#
Introduction to Pinholes
Pinhole cameras let light converge into a tiny hole (a pinhole!) and then diverge on the other side onto an image plane. In old cameras, this plane was the film. In digital cameras, it's a little more complicated, but the premise remains the same. This allows us to create this lovely diagram that forms the core of our vision systems:
#
Interpreting the Triangles
Ok, so what the heck does that mean? This is a vertical side-view of a camera, where the intersection of the two dashed lines is the pinhole of the camera. The section of the horizontal dashed line on the camera's side (labelled as f) is the distance between the pinhole and the image plane.
The pinhole of the camera, where light converges, is known as a focal point, and the distance between it and the image plane is known as the focal length!
The image plane's height is marked as py, indicating pixel y-axis length, and it represents a single column of pixels in the captured images.
This diagram doesn't have to be a vertical side-view, though; we can simply rename the py line to px and it is now a horizontal side-view, where the px line represents a single row of pixels in the captured image.
Don't get confused — we can't actually just say that py is the same as px; it's just a simple way to show that the camera's horizontal side-view shares proportionality with it's vertical side-view. When we put actual math into it, you'll have to consider the py and px sides separately.
#
Applications of the Triangles
These triangles allow us to approximate the location of a target, provided that we can detect it with computer vision, and that we have some knowns about it. Let's draw in a few more things on the diagram:
That was a lot. Let's take it down part by part: the point labelled target is whatever we're targeting, possibly a piece of retroreflective tape on the wall? target (in image) indicates the position of the pixel that shows the target in the camera. You'll notice that it's upside down on the diagram; this is a side-effect of the pinhole structure.
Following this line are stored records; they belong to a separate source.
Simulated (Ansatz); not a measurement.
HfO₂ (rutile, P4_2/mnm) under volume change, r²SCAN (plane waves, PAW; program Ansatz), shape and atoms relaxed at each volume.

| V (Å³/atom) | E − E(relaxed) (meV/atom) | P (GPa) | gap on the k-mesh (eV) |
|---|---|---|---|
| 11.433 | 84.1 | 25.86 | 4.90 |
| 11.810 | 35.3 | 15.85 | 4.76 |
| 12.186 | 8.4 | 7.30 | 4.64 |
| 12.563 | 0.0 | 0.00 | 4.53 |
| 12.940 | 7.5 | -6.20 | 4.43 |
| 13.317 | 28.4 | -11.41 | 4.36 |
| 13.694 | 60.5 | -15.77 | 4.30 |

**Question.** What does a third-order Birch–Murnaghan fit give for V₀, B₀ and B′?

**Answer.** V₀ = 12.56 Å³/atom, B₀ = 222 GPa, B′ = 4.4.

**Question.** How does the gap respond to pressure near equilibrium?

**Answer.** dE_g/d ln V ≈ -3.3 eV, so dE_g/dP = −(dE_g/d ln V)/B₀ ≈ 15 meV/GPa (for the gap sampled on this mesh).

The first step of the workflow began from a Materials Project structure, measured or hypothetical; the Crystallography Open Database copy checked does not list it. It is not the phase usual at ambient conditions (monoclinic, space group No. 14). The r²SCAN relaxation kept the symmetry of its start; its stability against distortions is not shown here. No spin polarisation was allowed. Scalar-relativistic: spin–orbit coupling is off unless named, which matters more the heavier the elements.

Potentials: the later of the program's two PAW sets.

The image gets flipped right-side up before it ever passes through to the code. However, drawing it like this makes it more intuitive to look at. Just remember that the py line is upside down!
Next, the segment marked h is the height of the target, relative to the camera's height (the distance vertically from the camera to the target). The segment marked d is the distance of the target from the camera laterally. The segment marked ph is the distance, in pixels, from the centre of the image to the pixel that the target appears on in the image.
So how do we use this diagram? Well, we can use the principle of similar triangles to solve for various unknowns: the triangle on the inside of the camera is proportional to that outside the camera. Here's what that looks like in an equation:
\frac{h}{p_h} = \frac{d}{f}
Since p_h and f are known (p_h because it's in the image and f because it's constant and intrinsic to the camera), we can solve for either d or h as long as we know the other one. For a real-world application, if we know that the retroreflective tape is 8 feet off the ground, we can solve for how far away it is from the camera. For example's sake, let's say that it's pixel height is 200 px, and the camera's focal length is 678 px. We can solve for d by cross-multiplying:
\begin{split} \frac{8 \textrm{ft}}{200 \textrm{px}} &= \frac{d}{678 \textrm{px}} \\ \frac{8 \textrm{ft} \times 678 \textrm{px}}{200 \textrm{px}} &= d \\ 27.12 \textrm{ft} &= d \end{split}
It's as easy as that! No complicated trigonometry or linear algebra. Things get quite a bit harder when you don't know either distance or height, or if your target is more complex than a simple piece of retro tape or apriltag that can be represented by a single point.